I loved reading this post by Seth Godin entitled “This is ours”…( http://sethgodin.typepad.com/seths_blog/2014/07/this-is-ours.html)
In my last post I commented on my learnings around the meaning and importance of resilience, and how, for us (and our children) to achieve this, we must recognise that we are all inter-related and interconnected – and that our actions will impact on others, and vice versa.
Seth makes a point in his post entitled “This is ours” related to what I was trying to say. Seth speaks of a well-dressed man he saw walking alongside a cycle path that turfed an empty water bottle into the surrounding woodlands. Seth asked the man in question to please ‘don’t do that’. The man meanwhile seemed taken aback at why Seth would be at all concerned about what he did with his empty water bottle! It’s not like the woodlands belonged to either of them!
Perhaps Seth is right when he says that in our “connection economy” where we increasingly share resources (not just natural – digital etc) – some people might begin to actually feel disconnected from the resources, that they belong to someone else, and therefore not treat those resources with care or respect, as they might if they felt the resource belonged to them.
For me – this links back in with the concept of interconnectedness and resilience. We do need to recognise that the resources we have available to us as a society are “ours” and that we must treat and use them with care – for our benefit, and the benefit of others. We also need to let people know that this is how we feel; that this is important to us.
Today I had to make a quick stop at a shop. After parking my car, I saw somebody park their car in a paraplegic-allocated bay and saunter away (apparently not suffering any difficulty).
I steamed for a bit, took a photo of his license plate, thought about what I was going to do with the picture – and noticed that the security guards were starting to look at me suspiciously – like I might be trying to steal the car! (my get-up as a Mom in a ‘mom mobile’ but just be a very good disguise for me getting up to no good:)).
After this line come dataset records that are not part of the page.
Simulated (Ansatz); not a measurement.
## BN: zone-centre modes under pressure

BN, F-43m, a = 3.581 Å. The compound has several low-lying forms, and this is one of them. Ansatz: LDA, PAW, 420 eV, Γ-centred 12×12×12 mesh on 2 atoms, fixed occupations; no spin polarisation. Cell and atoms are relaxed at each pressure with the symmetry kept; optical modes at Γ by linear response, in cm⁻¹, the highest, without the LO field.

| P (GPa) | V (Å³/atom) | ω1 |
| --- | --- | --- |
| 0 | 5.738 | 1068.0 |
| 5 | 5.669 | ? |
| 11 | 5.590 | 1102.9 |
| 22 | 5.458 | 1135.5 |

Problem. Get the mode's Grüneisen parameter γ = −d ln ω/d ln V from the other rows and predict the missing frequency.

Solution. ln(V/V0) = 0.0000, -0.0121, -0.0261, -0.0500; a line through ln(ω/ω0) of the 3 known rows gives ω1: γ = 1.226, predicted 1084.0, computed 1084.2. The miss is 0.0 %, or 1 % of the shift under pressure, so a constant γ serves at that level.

I left, ran my errand and when I got back – noticed the car was still there. I then decided to give the person the benefit of the doubt (perhaps they had not seen the paraplegic marking) while alerting them to the fact that he had in fact parked in a paraplegic bay (left a polite note (very polite I promise:)) on his windscreen under the sharp scrutiny of the security guards).
I do think it is important to care, and to let people know (in a calm and respectful manner) that we care.
Off to Cambridge tomorrow! Wishing you all a fantastic weekend!